Is 42 the New 60 in Procurement? New Research Shows CPOs Are Getting Ever Younger

Spend Matters welcomes another guest post from David C. Wyld, C.E. Laborde Professor of Management at Southeastern Louisiana University.

When should you hit your career peak? And if you don’t hit the pinnacle of success by that age, what are your prospects for the future?

Certainly, our perceptions of how age impacts your career prospects have changed over time. In the past, gray around the temples was considered to be an asset in your climb to the top of the corporate ladder. But we now live in an age where billionaires can wear hoodies and even be carded when buying a beer in some cases.

So when should you expect to reach the summit in your climb to corporate success? Today, we have an aging workforce that is working longer and deeper into the former “golden years” of retirement - whether by choice or forced by the fact that their retirement nest eggs have yet to recover from the Great Recession (if these nest eggs even existed in the first place). But while us AARP-card carriers are working into our 60s - and many into our 70s and 80s – it is becoming more and more common for us to report to managers and top executives that could be our children’s peers. Dare I say, even our grandchildren’s.

Recently, some fascinating research has emerged from the United Kingdom on this topic. It spotlights the role that age plays in having a successful procurement career, and the findings may surprise you. Warning, if you purchased your morning coffee with a senior discount, you might be seriously alarmed when you read what follows if you still want to rise to the top of your organization’s - or any company’s - procurement operations!

Wax Digital, a leading eProcurement software vendor based in Cheshire, England, recently issued a report on career progression in the procurement profession in the United Kingdom. The company surveyed CPOs (Chief Procurement Officers) in the largest publicly traded firms in the UK - the companies comprising the FTSE 350 Index. Through a process of interviews with well over a third of the FTSE 350 CPOs and analysis of their respective LinkedIn profiles, the research effort was able to paint a demographic picture of who these executives were and the path that took them to their success.

While this research was based on companies in the FTSE 350 Index (roughly the UK equivalent to the Fortune 500), its results are in line with previous research in the U.S. on career progression in large U.S. firms. The researchers found that top procurement executives were, by and large:

  • Well-educated (with close to a majority having college degrees and many having MBAs),
  • Well-connected on the Web (having an average of 338 LinkedIn connections and belonging to an average of nine groups through the social networking site)
  • Still overwhelmingly male (79% of CPOs were men).

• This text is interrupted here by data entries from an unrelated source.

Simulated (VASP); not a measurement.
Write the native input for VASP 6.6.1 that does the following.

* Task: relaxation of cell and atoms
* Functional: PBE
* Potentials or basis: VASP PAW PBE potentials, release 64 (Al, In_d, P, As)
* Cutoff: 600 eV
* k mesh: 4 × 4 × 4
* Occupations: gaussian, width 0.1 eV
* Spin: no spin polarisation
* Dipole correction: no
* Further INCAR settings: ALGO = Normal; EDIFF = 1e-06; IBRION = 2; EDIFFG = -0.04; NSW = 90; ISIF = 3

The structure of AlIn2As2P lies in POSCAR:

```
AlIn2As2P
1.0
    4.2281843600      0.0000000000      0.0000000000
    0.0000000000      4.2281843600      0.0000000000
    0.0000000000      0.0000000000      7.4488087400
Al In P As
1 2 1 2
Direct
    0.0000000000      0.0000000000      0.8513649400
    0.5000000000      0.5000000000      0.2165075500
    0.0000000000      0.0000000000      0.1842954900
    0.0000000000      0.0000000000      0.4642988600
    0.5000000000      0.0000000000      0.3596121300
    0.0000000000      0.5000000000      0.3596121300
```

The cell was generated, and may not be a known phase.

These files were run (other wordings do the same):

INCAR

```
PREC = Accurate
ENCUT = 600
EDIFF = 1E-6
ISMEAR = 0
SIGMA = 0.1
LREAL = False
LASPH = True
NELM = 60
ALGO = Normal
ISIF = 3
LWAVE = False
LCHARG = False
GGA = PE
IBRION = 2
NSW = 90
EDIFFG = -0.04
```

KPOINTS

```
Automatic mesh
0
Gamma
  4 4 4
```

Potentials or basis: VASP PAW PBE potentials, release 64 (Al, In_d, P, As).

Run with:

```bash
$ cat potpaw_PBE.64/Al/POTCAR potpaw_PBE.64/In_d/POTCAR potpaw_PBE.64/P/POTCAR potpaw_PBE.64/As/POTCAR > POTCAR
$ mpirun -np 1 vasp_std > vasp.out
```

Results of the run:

The study also found that CPOs were more than willing to take on new challenges and roles to advance their careers. The study found that the surveyed CPOs had been in their current position for just 2.5 years. To get to that top purchasing job, they had been willing to change jobs (on average once every three years prior to attaining the CPO title) and even companies (over four out of 10 had been recruited from another firm). Indeed, the Wax Digital researchers concluded that their findings showed that “the traditional image of procurement people (staying) in the same role and organization for many years is a thing of the past.”

By far however, the headline coming out of the survey conducted by Wax Digital was in regards to the ages of CPOs today in relation other C-level executives. The firm knew it, as they titled their report “42 IS the answer to the ultimate question of life, the universe and procurement career progression.” Indeed, their research found that amongst FTSE 350 corporations:

  • The average age when becoming CPO: 42
  • The average age of a CPO: 46
  • The youngest CPO: 35

What do you think of this trend of ever-younger CPOs? What is the situation at your company?